Learning takes three forms, each of which is best developed with a different kind of teaching. Knowledge of factual detail, taxononomy, tables, formulae, and other fixed objects of study, classification, and arrangement is conveyed by didactic instruction such as lecture and recitation or in textbooks. In the younger grades the recitation can be en masse with singing and verses. The usual way of learning it is to get it by heart. For those who learn through the eye, that means study of the printed page. Those who learn by the ear might prefer to say their lessons aloud, or hear them read. The action types and wiggle-worms will want to move around as they study, or may work with manipulatives such as flash cards that they can fiddle and twiddle.

Skill at writing, speaking, physical arrangement, handling the apparatus of a laboratory, or what my P. E. coach used to call “the fundamentals” and their combination, is built up through practice and demonstration guided by coaching. The coach intervenes with words, red ink, or demonstration of the right technique. What he or she does will be determined by the student’s needs after the initial demonstration (a didactic activity) is scheduled and presented. Skill is directly tied to achievement in an activity that demands it: mere dribbling is useless without a sense of basketball, and “information literacy” is useless without a subject that it can be applied to.

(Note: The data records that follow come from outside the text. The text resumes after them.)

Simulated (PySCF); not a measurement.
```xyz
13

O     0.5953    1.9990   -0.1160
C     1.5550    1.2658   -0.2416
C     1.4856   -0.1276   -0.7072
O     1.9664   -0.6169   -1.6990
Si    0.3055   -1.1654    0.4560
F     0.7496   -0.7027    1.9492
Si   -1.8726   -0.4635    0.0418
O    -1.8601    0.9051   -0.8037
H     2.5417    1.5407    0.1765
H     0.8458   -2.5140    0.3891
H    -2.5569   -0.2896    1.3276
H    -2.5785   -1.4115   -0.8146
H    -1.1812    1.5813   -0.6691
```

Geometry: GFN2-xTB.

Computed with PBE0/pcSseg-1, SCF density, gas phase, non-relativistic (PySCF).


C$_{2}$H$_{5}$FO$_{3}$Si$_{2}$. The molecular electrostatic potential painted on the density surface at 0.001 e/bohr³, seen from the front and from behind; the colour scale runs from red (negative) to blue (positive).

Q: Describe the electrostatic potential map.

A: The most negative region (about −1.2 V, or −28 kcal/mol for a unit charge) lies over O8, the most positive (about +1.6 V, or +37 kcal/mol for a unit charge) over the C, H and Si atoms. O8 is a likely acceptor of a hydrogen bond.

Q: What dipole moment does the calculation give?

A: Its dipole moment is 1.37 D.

Understanding, the bane of behaviorists and pons asinorum of pedagogues because it is an inner light, cannot be taught. Rather, we teachers must establish the conditions in which it can make its illuminations. The usual way of doing so is Socratic questioning or other demands for explanation and application that will show the inner light at work in unfamiliar terrain that has not been memorized. Since understanding can be mimicked in lousy assessments, a teacher looking for understanding must avoid those lousy assessments and set probing essay topics, seminars with question time, and conversations. Essays should receive clear, specific comments lauding insight and reproving glib superficiality. Consecutive thought should be evident. Teachers should demand sentence or paragraph answers showing needed detail in a matrix of good language.

A moment’s thought will yield the insight that didactic instruction is most suitable to electronic or textual mediation, while coaching and Socratic instruction demand human contact in order for skill to improve and understanding to dawn. A teacher with textbooks and e-stuff at his or her disposal should therefore arrange things so that precious class time is given over to interaction rather than simple exposition.

Looking into the backward and dark abysm of time at one of my early insights along these lines, I realized that I was foolish to take class time for the simple exposition of grammatical rules and the nuts and bolts of composition if I could shift that out of the classroom. I therefore bought texts of programmed instruction in grammar, and I devised written lessons to expand on Strunk and White’s lapidary pronouncements, which the students could work through in their own time (no apologies, Homework Lady: learning is great and the opportunity for helping students live is limited). Let them learn in the privacy of their own desktop to “enclose parenthetic expressions between commas[1]”, but let the teacher their writing coach use red ink and meet with them to discuss why they used commas on only one side of the non-restrictive appositive in their last essay. At that same meeting the teacher can offer suggestions on arrangement, diction, and concept-work; and he can ask for a rewrite.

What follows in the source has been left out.